What's getting to me is what comes after. I'm anticipating how you cope with this kind of situation with rgeard to bereavement, when people have had a very different view of someone than the one you've had. I don't think I'm going to live up to the usual grieving daughter image, but in a way I've already done my mourning - not even for the loss of the person I once knew through ill health, but for the 'loss' of a relationship I never had. (And it wasn't a relationship. You can't call it a relationship when only one person's needs are ever being considered.)

I'd be interested to know if you have any advice for someone in this kind of awkward situation, Beth, or if anyone else here has experience to share?

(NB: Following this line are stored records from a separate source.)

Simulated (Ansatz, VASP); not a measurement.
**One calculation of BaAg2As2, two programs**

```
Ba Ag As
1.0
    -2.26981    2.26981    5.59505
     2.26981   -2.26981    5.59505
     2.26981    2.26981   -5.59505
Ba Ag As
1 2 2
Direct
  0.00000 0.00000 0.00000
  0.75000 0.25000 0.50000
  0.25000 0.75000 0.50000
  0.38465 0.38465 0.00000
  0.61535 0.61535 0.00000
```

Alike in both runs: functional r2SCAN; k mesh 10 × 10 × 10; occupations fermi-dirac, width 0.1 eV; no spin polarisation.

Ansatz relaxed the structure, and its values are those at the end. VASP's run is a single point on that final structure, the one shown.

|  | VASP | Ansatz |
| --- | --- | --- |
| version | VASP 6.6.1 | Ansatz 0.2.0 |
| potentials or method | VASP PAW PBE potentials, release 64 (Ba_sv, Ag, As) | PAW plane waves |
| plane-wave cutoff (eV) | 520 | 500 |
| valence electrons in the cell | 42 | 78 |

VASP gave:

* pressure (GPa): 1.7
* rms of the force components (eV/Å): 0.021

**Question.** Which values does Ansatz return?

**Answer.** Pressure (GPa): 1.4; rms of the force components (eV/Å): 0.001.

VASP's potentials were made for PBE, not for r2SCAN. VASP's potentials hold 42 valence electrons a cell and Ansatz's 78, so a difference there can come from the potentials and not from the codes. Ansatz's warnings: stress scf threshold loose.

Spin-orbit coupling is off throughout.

Dealing with a Narcissistic Mother - Blog Entry

18 Jan 2008 07:37 AM

Hello, Beth - interesting article. Unfortunately, this sort of behavior sounds all too familiar. I'm wondering if it's also common for an N mother to have a complete obsession with proper appearance, be constantly criticial of the tiniest flaw, expect a daughter to spend hours on her hair, face, clothes etc, tell her that 'not making the best of yourself' is the real reason she doesn't have friends or boyfriends - and yet, when the daughter does make up, choose clothes she likes wearing, or someone else compliments her on her appearance, the mother is angry and condemnatory? I'm guessing it's to do with competition, having another female in the house, but would be interested in your views as a professional. There has of course been lots of other stuff over the years. It seems Ns, if this one is typical, have completely inverted priorities - little superficial things are important to them, and grounds for rage or coldness if they're not perfect, whereas real important, deep stuff, like your feelings, the kind of person you really are or want to be, gets dismissed and ridden over roughshod. I've come to the conclusion - after several bouts of depression, the most recent a few years ago now - that perfectionism is a killer; the only person I have to be 'good enough' for is me. Nmother is in a NH now, and it's sometimes hard to explain to people why there is absolutely no way we could ever have her move in with us - it is difficult when people, and this includes many authors on the subject, think there 'should' be that sense of obligation to an elderly parent. Anyway, thanks for the article. It's helpful to know that there is an explanation for this kind of behavior.